I am currently in Nahualá in the western highlands of Mayan Guatemala filming a documentary on the region, Unrecorded Spirits: Life in Mayan Guatemala. Since 2005 I have worked on health research and intervention projects focused on alcohol abuse and domestic violence. I am making this film partly due to the inherent lack of context in academic research, which also generally only produces articles that most can't or won't read. I aim to convey an experience that is complex, in a manner that can be accessed by more than a few. An example of dismissed context and simplification comes to mind with the concept of the "end of the world" pertaining to the end of the Mayan calendar. I find the sensationalized subject to demean the experience of the people here, many of whom experience a world that is swarmed by daily threats of an end that is very real.
Recently I asked a nun about the sexual abuse of women. Her eyes lit up, as she was overwhelmed by the amount that existed and had too many stories and not enough breath to tell them. The answer was resounding: It's everywhere, all the time. To dispel with hyperbole, this is not rape happening around every corner. This is a systemic form of violence that poses very real threats, with very little possibility of recourse.

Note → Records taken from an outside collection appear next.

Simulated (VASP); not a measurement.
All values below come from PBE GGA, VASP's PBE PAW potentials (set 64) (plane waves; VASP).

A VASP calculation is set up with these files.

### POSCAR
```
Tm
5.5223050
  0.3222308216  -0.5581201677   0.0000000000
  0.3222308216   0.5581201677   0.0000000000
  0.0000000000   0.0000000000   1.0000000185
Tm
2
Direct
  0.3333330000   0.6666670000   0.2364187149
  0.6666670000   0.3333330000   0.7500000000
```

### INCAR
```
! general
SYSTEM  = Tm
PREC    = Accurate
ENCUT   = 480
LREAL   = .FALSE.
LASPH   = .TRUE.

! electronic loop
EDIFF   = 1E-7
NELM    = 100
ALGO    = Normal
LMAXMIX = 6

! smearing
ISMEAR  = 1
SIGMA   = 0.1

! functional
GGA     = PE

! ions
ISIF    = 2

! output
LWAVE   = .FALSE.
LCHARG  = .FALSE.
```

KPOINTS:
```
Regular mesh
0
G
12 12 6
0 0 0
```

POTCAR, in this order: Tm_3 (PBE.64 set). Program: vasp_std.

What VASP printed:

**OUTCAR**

The first example she gave was of a young mother who was abandoned by her husband, a too-common occurrence that can greatly exasperate family welfare needs. This woman ventured to another town in search of work and stayed with an aunt. This aunt kept boarders, and while this young woman spent the night, the aunt sold her niece's rights to one of the boarders and allowed him to rape her. This rape resulted in a pregnancy and a second young child for this single mother.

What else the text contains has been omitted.